Dr. Jennifer Lewis
Office: CHE 202
Dr. Jennifer Lewis is a professor in the Department of Chemistry at the University of South Florida. Her area of specialization within chemistry is educational research. Current research projects involve the assessment of student learning and attitudes, the evaluation of a doctoral program, and analysis of student participation patterns in small learning groups.
B.S., North Dakota State University
Ph.D., Pennsylvania State University
With a national imperative to improve student learning in the STEM (science, technology, engineering and mathematics) disciplines, chemistry has been a center of educational research and curriculum development activity. Research in the Lewis group focuses on current trends in the teaching and learning of chemistry at the undergraduate level.
WHO CAN MAKE IT HAPPEN? THE ADOPTION AND IMPLEMENTATION OF REFORMS
Research from the Lewis group on national curriculum dissemination efforts has estimated adoption figures, reported on barriers to adoption, and discussed faculty perceptions of reform at the national level. Exploring faculty attitudes toward reform reveals deep-seated beliefs regarding the teaching and learning of chemistry. Creating strategies for conceptual change will continue to be an integral part of national efforts to promote successful adoption of new curricula for undergraduate chemistry, and the Lewis group is currently working in collaboration with other researchers to create mechanisms for technology-mediated dissemination of assessment data to drive conceptual change. Locally, the Lewis group has spearheaded adoption and implementation of Peer-Led Guided Inquiry (PLGI) and the Science Writing Heuristic (avogadro.chem.iastate.edu/SWH/). PLGI, which was developed by the Lewis group, has roots in Peer-Led Team Learning (www.pltl.org) and Process-Oriented Guided Inquiry Learning (www.pogil.org).
YES, BUT DID IT WORK? THE SEARCH FOR EFFECTIVENESS
The Lewis group continues to be active in the determination of whether curricular changes can be associated with positive student outcomes. At the national level, members of the Lewis group have the opportunity to gather data on student learning outcomes in conjunction with large curriculum development projects for a variety of courses, from those for non-science majors all the way to upper-division biochemistry. Locally, results for PLGI, which replaces one lecture per week with a guided inquiry cooperative-learning activity, warranted the expansion of this program, now a regular part of first semester general chemistry at USF. Nationally, the Lewis group has been recognized for its evaluation of PLGI, termed "a promising practice worthy of additional exploration" by the Academic Competitiveness Council. (U.S. Department of Education, Report of the Academic Competitiveness Council, Washington, D.C., 2007) Research on PLGI and other curricular innovations currently implemented at USF is ongoing.

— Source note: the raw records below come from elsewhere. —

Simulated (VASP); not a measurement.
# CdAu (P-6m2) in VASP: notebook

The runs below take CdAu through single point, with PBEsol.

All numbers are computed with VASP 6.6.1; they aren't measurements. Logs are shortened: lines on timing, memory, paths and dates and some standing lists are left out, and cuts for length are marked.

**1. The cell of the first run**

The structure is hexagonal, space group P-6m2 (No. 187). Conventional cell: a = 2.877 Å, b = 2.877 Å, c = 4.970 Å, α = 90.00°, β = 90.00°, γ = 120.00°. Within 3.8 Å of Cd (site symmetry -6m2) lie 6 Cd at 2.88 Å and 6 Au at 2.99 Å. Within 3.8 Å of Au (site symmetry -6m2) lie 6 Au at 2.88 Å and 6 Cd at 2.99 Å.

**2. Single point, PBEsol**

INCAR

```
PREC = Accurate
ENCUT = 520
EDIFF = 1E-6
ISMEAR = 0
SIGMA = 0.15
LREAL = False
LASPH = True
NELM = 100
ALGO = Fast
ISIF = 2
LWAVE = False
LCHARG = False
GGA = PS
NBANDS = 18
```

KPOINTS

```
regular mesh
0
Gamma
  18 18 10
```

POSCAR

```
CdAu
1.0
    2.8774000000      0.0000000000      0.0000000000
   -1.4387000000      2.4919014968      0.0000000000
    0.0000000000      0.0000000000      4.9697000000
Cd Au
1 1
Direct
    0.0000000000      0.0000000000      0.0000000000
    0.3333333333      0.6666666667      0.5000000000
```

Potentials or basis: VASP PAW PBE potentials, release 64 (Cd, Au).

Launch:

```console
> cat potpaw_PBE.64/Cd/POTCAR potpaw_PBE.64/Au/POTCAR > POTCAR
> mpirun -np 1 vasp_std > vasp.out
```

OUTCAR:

EQUITY: FOR WHOM DID IT WORK? VALUING MULTIPLE PERSPECTIVES
A third major focus area for research in the Lewis group has been at-risk populations, particularly those students who find themselves floundering in general chemistry and therefore potentially barred from continuing in science-related careers. This research also incorporates efforts to understand attitudes toward chemistry and to improve overall achievement for women and under-represented minorities in the sciences.